The company announced today that the U.S. Patent and Trademark Office had confirmed the validity of the key patent on its $12.7 billion-a-year cholesterol drug. Generic-drug maker Ranbaxy Laboratories had filed a re-examination request last year. Now that Pfizer's won multiple U.S. court battles against Ranbaxy's bid to market generic Lipitor before the drug's patent expires in March 2010, the direct generic threat to Lipitor in the U.S. seems decisively defeated.

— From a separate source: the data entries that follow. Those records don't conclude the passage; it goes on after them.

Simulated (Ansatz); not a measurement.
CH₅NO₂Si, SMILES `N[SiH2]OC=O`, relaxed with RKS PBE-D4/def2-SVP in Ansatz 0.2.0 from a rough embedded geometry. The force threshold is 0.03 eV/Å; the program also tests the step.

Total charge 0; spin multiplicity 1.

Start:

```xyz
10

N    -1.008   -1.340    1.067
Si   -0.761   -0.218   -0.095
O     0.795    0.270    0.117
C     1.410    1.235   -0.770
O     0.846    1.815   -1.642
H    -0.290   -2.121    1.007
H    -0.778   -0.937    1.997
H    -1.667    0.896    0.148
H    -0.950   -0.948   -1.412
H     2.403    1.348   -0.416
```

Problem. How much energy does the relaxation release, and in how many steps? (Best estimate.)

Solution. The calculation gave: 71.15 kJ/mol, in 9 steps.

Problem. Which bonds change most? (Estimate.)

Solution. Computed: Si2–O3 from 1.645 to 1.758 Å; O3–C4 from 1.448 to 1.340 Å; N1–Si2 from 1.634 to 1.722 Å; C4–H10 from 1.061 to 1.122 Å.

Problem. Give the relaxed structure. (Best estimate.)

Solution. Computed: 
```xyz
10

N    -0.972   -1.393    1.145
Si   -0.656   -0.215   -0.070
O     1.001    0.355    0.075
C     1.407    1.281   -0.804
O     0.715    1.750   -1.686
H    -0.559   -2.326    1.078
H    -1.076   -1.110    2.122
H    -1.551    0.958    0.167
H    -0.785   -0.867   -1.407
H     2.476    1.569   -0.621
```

Although Ranbaxy seems to have failed in the United States, it's successfully overturned Lipitor patents in some other global jurisdictions, including Norway last year. Ranbaxy and other generic manufacturers also have defeated Pfizer in the Canadian Federal Courts, where they now await the results of Pfizer's appeal.

Eventually, some generic Lipitor will leak into markets where Pfizer still has exclusivity. But generic versions of Merck's (NYSE: MRK) rival cholesterol drug Zocor, which debuted in 2006, may pose a greater challenge. Facing added competition from much cheaper generic versions of a similar statin drug, in what Pfizer calls a "price-sensitive" environment, Lipitor U.S. sales fell 18% year over year in the first quarter. With Ranbaxy foiled, this generic threat to Lipitor deserves investors' closest attention.